The New Zealand-born vice chancellor of Bethlehem University, Br Peter Bray FSC, says a climate of fear has enveloped the West Bank as violence there threatens to explode in addition to the war on Gaza.
“In my 15 years living here I’ve never experienced Palestinians being so frightened,” he told The Catholic Weekly in an interview by Zoom from Bethlehem, which is under lockdown.
“They are just so conscious of the brutality underway in Gaza and the lack of any respect for life there.
“And the thinking is, ok once they’ve finished with Gaza, what’s going to happen on the West Bank?”
One of Br Bray’s third-year students, Khaled Al-Muhtasibb, was killed in Jerusalem on 12 October and both the president of the student senate and a security guard were arrested on different occasions but later released amid tightened security measures and clashes with authorities.
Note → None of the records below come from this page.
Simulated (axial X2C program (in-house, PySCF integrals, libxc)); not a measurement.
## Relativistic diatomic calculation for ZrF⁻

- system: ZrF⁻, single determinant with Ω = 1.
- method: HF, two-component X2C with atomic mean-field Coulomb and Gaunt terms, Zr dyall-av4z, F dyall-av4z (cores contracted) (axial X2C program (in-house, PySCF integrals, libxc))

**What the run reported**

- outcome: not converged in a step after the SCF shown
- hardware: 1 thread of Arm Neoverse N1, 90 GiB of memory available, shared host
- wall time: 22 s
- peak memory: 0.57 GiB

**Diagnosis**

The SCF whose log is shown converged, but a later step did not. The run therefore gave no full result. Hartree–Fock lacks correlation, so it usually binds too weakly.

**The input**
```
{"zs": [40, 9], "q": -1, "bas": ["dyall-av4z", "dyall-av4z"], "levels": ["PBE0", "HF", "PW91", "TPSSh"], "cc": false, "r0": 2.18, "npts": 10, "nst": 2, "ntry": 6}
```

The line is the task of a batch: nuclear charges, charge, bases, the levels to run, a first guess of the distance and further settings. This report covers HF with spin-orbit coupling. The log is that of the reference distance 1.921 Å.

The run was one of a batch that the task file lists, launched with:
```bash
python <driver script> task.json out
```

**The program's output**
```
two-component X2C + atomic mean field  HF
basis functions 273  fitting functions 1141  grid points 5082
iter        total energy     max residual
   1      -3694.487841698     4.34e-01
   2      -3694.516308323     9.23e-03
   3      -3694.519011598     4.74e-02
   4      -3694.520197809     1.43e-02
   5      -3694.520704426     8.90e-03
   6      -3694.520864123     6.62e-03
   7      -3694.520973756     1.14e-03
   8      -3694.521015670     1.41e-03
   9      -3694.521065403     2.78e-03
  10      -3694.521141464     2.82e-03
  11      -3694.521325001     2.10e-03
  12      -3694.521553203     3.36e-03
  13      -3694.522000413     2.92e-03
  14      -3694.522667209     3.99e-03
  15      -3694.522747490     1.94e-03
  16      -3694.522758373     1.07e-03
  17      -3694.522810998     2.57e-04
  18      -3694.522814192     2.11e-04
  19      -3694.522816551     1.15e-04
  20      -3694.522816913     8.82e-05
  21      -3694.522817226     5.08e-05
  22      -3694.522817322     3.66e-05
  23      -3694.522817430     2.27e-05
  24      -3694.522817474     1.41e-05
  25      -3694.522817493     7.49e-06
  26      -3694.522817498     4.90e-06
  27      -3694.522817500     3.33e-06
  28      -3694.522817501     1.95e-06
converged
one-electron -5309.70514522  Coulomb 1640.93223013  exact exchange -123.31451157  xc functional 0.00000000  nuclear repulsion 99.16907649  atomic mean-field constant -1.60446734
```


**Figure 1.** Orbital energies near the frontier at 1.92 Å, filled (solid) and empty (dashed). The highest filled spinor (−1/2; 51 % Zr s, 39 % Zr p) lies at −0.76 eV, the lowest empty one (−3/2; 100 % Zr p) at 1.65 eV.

The university has lost contact with all of its graduates in Gaza but Br Bray learnt through the Latin Patriarchate’s office that a number of students of a new online course had been recently killed.
“There’s a notice in Jerusalem that if any Palestinians supported anything on social media they can be arrested,” Br Bray said.
“It’s an attempt to keep them under control I think and to avoid hyping people up about the brutality of the occupation.”
He said people were worried at the news that Israel’s security minister Itamar Ben-Gvir had begun issuing thousands of assault rifles to civilian “security teams,” including members of the illegal “settler” movement throughout the West Bank, amid increasing clashes and reports of Palestinians being driven from their homes and properties.
“And so often the settlers are accompanied by soldiers to protect them. So it’s a chaotic and incredibly disempowering experience for Palestinians,” Br Bray said.
“I’m very much of the opportunity that what’s happening now is a game-changer. It’s not going to be possible to go back to what it was before October 7.”
Around 170 Palestinians are reported to have been killed in the West Bank including 46 children, 2,500 injured, more than 2000 arrested and more than a dozen communities displaced since the 7 October terror attacks by Hamas on Israeli military and citizens.
The university’s eighth vice-chancellor had signalled his desire to retire in December before violence broke out.
In the meantime, Br Bray said that the university remains an “oasis of sanity” and safe but mostly empty—with Bethlehem’s entry checkpoints sealed, all classes have moved online.
Counselling is being offered but it is a struggle to engage students and faculty on academic matters when they are worried about their relatives and friends in Gaza, and grieving deaths, Br Bray said.
One graduate living nearby said his wife’s immediate and extended family members were among nearly 20 people killed by an airstrike on an adjacent building while they were sheltering in the St Porphyrios Greek Orthodox Church on 19 October.
With the tourism and pilgrimage industry stopped and work permits for Palestinians now useless, many West Bank families are also without an income for the foreseeable future.
“Psychologically, it is having a devastating impact,” Br Bray said.
“But on campus it’s a beautiful autumn here, very quiet and it’s very surreal because if I hadn’t been watching the news, I’d have no idea that 60kms from here 100s of Palestinians are being killed.”
Br Bray has been accused of being “unbalanced” in his perspective on this latest war in the Holy Land, “but this is not a balanced situation,” he said.
“We at Bethlehem University are opposed to any killing, full stop. But this has been going on for 75 years.
“As I look at it the Palestinian people have been in that concentration camp (of Gaza) for 16 years now.
“There’s no future and no hope for them there.
“People interpret that to mean I approve of what Hamas did but that’s not the point, I think it’s important to see the wider context in which that happened.”